Breaking Tradition: A Look at Innovative Funding Solutions for Cash-Strapped Utilities
Utilities are facing tough decisions about how to implement sorely-needed upgrades with declining capital resources. Looking outside traditional funding models, there are public-private partnerships, design-build options and other alternative funding strategies available to mitigate these financial challenges.
By Sarah Fister Gale
Across the country, utilities are facing tough decisions about how to implement sorely-needed upgrades with declining capital resources.
The American Water Works Association (AWWA) predicts that repairing the aging water and wastewater infrastructure across the U.S. will cost $2 trillion over the next 25 years. And with dwindling grants from federal sources, that leaves utilities and municipalities to pick up much of the tab.
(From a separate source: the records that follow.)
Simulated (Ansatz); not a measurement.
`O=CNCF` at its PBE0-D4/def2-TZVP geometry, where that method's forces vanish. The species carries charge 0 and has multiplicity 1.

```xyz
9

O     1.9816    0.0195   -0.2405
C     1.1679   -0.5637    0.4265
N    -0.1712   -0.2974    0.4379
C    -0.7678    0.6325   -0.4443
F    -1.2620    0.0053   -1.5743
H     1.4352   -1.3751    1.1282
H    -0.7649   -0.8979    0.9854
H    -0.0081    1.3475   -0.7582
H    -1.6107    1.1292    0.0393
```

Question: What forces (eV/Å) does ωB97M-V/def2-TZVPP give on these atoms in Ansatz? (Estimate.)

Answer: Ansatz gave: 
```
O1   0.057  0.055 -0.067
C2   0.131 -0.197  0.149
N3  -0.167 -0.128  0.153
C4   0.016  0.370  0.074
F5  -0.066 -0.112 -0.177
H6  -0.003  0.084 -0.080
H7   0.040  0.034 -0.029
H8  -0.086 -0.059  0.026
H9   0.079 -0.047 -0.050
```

In the past, utilities would have turned to the bond market to raise capital for these projects, said John de Yonge, director of account enablement for the Global Cleantech Center at Ernst & Young. But that's no longer a viable choice. "The financial crisis made everyone wary of taking on new debt," he said. "Even if it's available, it's not an attractive option." So what is a utility to do?
|An infusion of capital helped BMUA pay off debt and will help finance the city's multimillion-dollar capital improvement plan.|
The PPP Alternative
It's time to look outside of traditional funding models and get more innovative, suggested Michael Deane, executive director of the National Association of Water Companies (NAWC) in Washington, D.C. "There is a lot of capital out there, and utilities are a good investment."
Many utilities are finding solutions - and cash - in the private sector through public private partnerships (PPPs). PPPs are a lot more common outside of the U.S., but it's a viable way to introduce new sources of capital into the water sector, de Yonge said.
Through PPPs, private sector developers and investors provide capital and perform upgrades and maintenance in exchange for temporary or permanent ownership of the assets. "It provides a lot of benefits to the utility," de Yonge said. "They get money, upgraded systems and potentially lease payments."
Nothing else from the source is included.